Del. Danica Roem Gives Keynote at First Ever ELE(Q)T Symposium

Christina Luk ‘21
Staff Editor

On Wednesday, October 3, the ELE(Q)T Project for LGBTQ Leadership launched its first symposium: an afternoon-long series of workshops and speaker-panels aimed at training and empowering young LGBTQ leaders to run for political office. The event was capped by a keynote address by Virginia Del. Danica Roem, a Democrat who sits in the Virginia House of Delegates representing the 13th District, which includes the City of Manassas Park, Town of Haymarket, and Prince William County portions of Manassas and Gainesville.

Delegate Roem addresses attendees in Caplin Pavilion. Photo Kolleen Gladden / Virginia Law Weekly.

Delegate Roem addresses attendees in Caplin Pavilion. Photo Kolleen Gladden / Virginia Law Weekly.

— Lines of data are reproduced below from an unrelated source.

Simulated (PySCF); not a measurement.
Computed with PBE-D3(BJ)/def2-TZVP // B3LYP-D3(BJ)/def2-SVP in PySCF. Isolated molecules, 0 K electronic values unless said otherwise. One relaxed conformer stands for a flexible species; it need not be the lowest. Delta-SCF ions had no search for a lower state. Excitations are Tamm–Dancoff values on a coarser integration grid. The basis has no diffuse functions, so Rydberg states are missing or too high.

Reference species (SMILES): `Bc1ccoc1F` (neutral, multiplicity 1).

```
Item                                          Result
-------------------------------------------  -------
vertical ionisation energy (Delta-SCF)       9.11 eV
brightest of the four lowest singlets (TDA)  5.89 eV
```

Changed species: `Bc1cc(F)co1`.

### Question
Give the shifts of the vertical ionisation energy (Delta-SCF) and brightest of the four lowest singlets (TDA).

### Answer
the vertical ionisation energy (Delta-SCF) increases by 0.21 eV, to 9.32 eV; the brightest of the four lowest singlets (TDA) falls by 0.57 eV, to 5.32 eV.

A big shout out to the student organizers of this event: Michael Denton, Co-Chair for Fundraising & Lambda Law Alliance Liaison; Cody Reeves ’19, Co-Chair for Fundraising; Courtney Koelbel ’19, Chair for Operations; Joe LoPresti ’20, Chair for Marketing; Chance McCraw ’21, Chair for Programming; and Timothy Sensenig ’20, Founder and Event Director. 

Sensenig opened the event and gave the audience a few statistics to bear in mind: Over 50 percent of all politicians and presidents are lawyers. Compared to the 5 percent of people in the general population who think about running for office, up to 58 percent of lawyers consider running for office. LGBTQ lawyers are therefore well positioned to make a big difference because, even though 10 percent of the population identifies as LGBTQ, only 0.1% of all elected offices identify as such.

Following Timothy’s address, Dean Risa Goluboff took the stage to introduce Del. Roem, who gave the Dean several thumbs-ups throughout her introduction. Del. Roem is the first openly out transgender woman to be elected to state legislature, ousting Republican incumbent Bob Marshall, who held the seat for twenty-five years. Del. Roem is a thirty-four year old stepmom; she’s lived her entire life in her district, and she was a journalist for the Gainesville Times for nine years, winning seven Virginia Press Awards during that time. For young leaders everywhere, Dean Goluboff said, “Delegate Roem represents hope and opportunity.”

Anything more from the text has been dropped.